“Did you finish Chapter 2 yet? Did you finish Chapter 2 yet?”, I kept being asked. My bud wanted to argue with me about the game but I was still stuck on the final boss. “Lower the difficulty!”, he told me. “No”, I replied.
I was playing on Normal Difficulty and having a good amount of fun doing it. Going up against various monsters and figuring out their attacks and the timing and saying to myself stuff like “parry, parry, PAUSE, parry, PAUSE PAUSE, wait for the arm… GRADIENT COUNTER” and feeling like I’d figured out a puzzle when I finally had a no-hit combat against monsters that had me reloading the game a half hour before.
It felt vaguely like “getting good” felt in Elden Ring.

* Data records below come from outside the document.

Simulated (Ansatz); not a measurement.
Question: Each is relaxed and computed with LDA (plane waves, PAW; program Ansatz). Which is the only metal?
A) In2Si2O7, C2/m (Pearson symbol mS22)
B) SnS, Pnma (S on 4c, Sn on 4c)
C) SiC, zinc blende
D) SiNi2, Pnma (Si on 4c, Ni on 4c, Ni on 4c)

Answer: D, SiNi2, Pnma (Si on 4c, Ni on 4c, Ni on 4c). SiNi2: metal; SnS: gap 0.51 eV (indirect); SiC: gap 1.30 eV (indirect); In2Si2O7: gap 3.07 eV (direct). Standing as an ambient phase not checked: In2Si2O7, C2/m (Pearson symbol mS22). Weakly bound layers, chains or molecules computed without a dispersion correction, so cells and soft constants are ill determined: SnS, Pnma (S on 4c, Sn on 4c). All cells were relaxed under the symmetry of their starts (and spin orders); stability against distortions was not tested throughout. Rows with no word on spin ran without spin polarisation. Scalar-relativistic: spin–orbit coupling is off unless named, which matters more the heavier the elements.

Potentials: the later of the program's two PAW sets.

Then I got to the end of Chapter 2. I fought the Chapter Boss and got rolled up until I figured out some of the timing and then I found out that, oh, this boss has two forms. Dang it. And then the second form of the boss did an amazing job of rolling me up. So I had to figure out the timing all over again. This attack involves two quick parries and then a jump. That attack involves a parry and then a pause and then a gradient counter. Figure out the timing, figure out the timing… dang it. I died again.
“Lower the difficulty!”
“No.”
I finally figured it out. “This is it,” I thought. “I get to see the cutscene.” I climbed up the hill and saw that we entered a cutscene and I thought “Finally… I’ll learn what’s going on.”
As it turns out, the chapter boss that I thought was the final boss was *NOT* the final boss but the penultimate boss. I had the final boss to fight and I had to figure it out.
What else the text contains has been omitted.